Known for inspiring copycats from rival platforms like Instagram and YouTube, TikTok now seems to be stealing a page or two from relatively new player BeReal, the “anti-Instagram” app that prompts users to upload a photo of themselves once per day without the help of editing tools or filters.
On Sept. 15, the ByteDance-owned platform announced its newest offering, TikTok Now. The feature utilizes a similar dual-camera function to the one BeReal is known for, challenging users to post a 10-second video or a picture of themselves spontaneously each day. Similar to BeReal’s push notification — “It’s Time to BeReal” — users receive a message reading “Time to Now” on TikTok.
At the moment, TikTok Now is available as a standalone app in some regions but is only being offered as a built-in feature in the U.S., BeReal’s largest market. Some hypothesize the experiment could represent TikTok vying to win over markets where BeReal hasn’t yet gained a foothold. Given TikTok’s size and favor with Gen Z, it could also help marketers gauge whether the candid BeReal format is something that holds appeal on a larger scale.
“The level of success that TikTok sees by using BeReal’s strategy will help dictate whether this is just a trend for a certain audience that loves to engage and share this way — or whether there is a broader appetite for this type of content,” said Rob Jewell, chief growth officer at Power Digital, in an email.
Ditching the script
Founded in France, BeReal today boasts more than 10 million daily active users, up from 10,000 daily users just a year ago, and has been downloaded over 43 million times. Almost 41 million of those installs occurred this year, according to Apptopia findings, with the U.S. contributing 40% of new users. Other top markets inlcude the U.K. and France. At the time of publication, BeReal was ranked the No. 1 free app in the iOS App Store, four spots ahead of TikTok.
Interest in a more candid format ties into demand from consumers for authenticity, a value that has dominated the way brands try to shape their social media strategy. Brands using BeReal could feel like a breath of fresh air for consumers feeling bogged down by edited and scripted content, according to Annie Leal, vice president of content at digital media company My Code.
“The allure of [BeReal] is the spontaneity and unfiltered quality followers get to experience,” Leal said in an email. “With so many platforms that create opportunities for polished editing, it is refreshing to get a “real” look at a brand and the personalities behind them.”

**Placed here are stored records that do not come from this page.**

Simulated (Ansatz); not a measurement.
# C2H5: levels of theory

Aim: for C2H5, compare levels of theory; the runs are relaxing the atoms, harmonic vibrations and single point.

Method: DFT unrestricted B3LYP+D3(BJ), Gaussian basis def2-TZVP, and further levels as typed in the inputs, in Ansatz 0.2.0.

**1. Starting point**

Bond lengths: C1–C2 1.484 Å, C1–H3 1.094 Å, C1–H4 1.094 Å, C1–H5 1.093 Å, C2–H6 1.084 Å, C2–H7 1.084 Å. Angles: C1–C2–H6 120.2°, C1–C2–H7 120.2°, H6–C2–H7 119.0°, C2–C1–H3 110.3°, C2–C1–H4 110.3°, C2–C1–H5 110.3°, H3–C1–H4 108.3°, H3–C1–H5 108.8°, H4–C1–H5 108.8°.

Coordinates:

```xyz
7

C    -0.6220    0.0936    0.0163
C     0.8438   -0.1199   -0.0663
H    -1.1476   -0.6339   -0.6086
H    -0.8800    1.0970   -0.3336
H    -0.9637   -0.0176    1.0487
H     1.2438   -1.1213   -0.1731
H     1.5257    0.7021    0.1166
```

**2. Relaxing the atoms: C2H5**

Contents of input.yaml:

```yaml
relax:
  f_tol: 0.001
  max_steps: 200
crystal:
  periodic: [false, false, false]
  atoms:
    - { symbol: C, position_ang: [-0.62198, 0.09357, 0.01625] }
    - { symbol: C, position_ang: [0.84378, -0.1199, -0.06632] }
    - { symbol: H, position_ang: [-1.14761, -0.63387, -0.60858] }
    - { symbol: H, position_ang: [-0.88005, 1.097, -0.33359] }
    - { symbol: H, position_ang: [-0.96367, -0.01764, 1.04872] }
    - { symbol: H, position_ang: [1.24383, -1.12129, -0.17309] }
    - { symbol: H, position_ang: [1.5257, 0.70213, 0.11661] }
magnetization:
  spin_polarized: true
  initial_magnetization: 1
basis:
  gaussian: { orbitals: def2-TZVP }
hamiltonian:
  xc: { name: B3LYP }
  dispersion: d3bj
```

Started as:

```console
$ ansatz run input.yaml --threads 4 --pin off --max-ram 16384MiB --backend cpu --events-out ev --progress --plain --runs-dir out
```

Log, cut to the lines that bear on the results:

Some have already tried their hand at BeReal. Chipotle, one of the first major brands to activate on the platform, shared reusable promo codes in its posts for a week that were redeemed in less than a minute. Beauty brand E.l.f. also took to the platform to give users exclusive access to behind-the-scenes content, like sneak peeks of product drops and photo shoots.
“There are so many opportunities for brands to build organic following and showcase their personality and values through this new medium the same way that many brands had an enormous advantage being the first to jump on TikTok,” Leal said. “More importantly, it is a chance for brands to set the trends themselves and be at the forefront of what ‘works’ in terms of brand marketing on BeReal.”
Chipotle and E.l.f. both command massive followings on TikTok and represent the types of brands that could, in theory, experiment with TikTok Now. In the same way that Instagram Stories once grabbed attention away from its Snapchat progenitor, TikTok Now might eventually hurt the odds of other big brands prioritizing BeReal, especially since TikTok has a more established ad infrastructure and sales relationships.
“The larger platforms like TikTok have very little to lose by testing the functionality BeReal offers,” said Jewell.
Testing the waters
Currently ad-free, BeReal is reportedly exploring subscription models that include in-app purchases in place of an ad-supported model, though the latter may still be in the cards. If ads are to come in the future, it would likely be a slow rollout, selling manually to larger brands and agencies before a self-service option is available, Jewell said.
TikTok meanwhile already has a booming ads business and recently revamped its social commerce offering ahead of the holidays. Lacking the framework and resources to offer such features could prove to be a disadvantage for BeReal if it looks to ad dollars in the near future.
“In the short term, we can expect BeReal to focus on user growth and engagement, whereas the advertising platform could be years away,” Jewell said.
A faster way to connect with users on the platform could be through influencer activations, he added, strategically utilizing BeReal’s Discovery feature to tap into various markets. In August, it was reported that the app may be working on a new feature called “Discover your friends of friends” that could support potential influencer activations.
Though TikTok’s move to copy BeReal is noteworthy, it’s not the only platform paying attention to the newcomer. In August, Snapchat rolled out its own dual-camera feature with enhanced tools, including the ability to pick multiple different layout options and add lenses, music and stickers to posts. Instagram is also rumored to be crafting something similar, called IG Candid Challenges, that prompts users to post within a two-minute window.
Cloning BeReal isn’t a surefire way to the top if the outpouring of TikTok copycats is any indication. Instagram Reels, a TikTok clone, has been promoted heavily by parent Meta but seen engagement nowhere near that of its budding rival. Still, making the dual-camera, candid concept popularized by BeReal more mainstream could help answer the question of whether or not brands should bank on it as they chase the next emergent social media trend.